Lanpro has secured outline planning permission for the development of a 36.87 ha site comprising a minimum of 803 dwellings with access roads and associated infrastructure at land south of Salhouse Road in Sprowston. Although the housing layout is indicative, the application proposals will likely deliver a mix of housing types at a range of densities including a significant proportion of affordable homes.
The plans also include a new primary school, for which two hectares of land will be put aside as part of a Section 106 agreement. A Bus Rapid Transit (BRT) scheme will run along the Salhouse Road / Gurney Road corridor and improvements will also be made to the Norwich Cycle Network as part of the Pink Pedalway. A management company will be set up to manage and maintain the new areas of open space, play areas and green infrastructure that will be delivered as part of the scheme. Finally, a new link road between Salhouse Road and Plumstead Road will be built under another planning application that was submitted alongside this application and planning officers have made it clear they expect the link road application to be approved under delegated powers, meaning it will not be necessary for it to go before the planning committee.
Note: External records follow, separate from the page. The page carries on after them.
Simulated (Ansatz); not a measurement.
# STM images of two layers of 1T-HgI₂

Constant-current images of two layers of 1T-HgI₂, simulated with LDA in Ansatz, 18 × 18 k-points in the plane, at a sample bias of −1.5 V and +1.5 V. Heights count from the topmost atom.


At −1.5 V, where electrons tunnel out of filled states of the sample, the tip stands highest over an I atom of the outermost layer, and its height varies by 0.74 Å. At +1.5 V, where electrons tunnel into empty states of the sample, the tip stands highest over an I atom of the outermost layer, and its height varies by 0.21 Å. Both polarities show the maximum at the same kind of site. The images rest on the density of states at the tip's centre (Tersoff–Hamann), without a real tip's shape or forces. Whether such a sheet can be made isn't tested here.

Chris Leeming, Managing Director of Lanpro, said:
“This is an excellent scheme which will provide a diverse range of housing types including much needed affordable homes within an area of Greater Norwich which has already been designated by Broadland District Council as being particularly suitable for housing delivery. The site is situated fairly close to the employment opportunities that exist at Broadland Business Park, Rackheath and Salhouse Road and residents who work in Norwich City Centre can benefit from the Bus Rapid Transit scheme that will not only get them to work quickly but will also reduce their reliance on cars. The new primary school and open spaces demonstrate our client’s commitment to delivering sufficient social and green infrastructure as part of the plans, and in the final analysis, the area will undoubtedly become a truly sustainable neighbourhood in which people want to live well into the future.”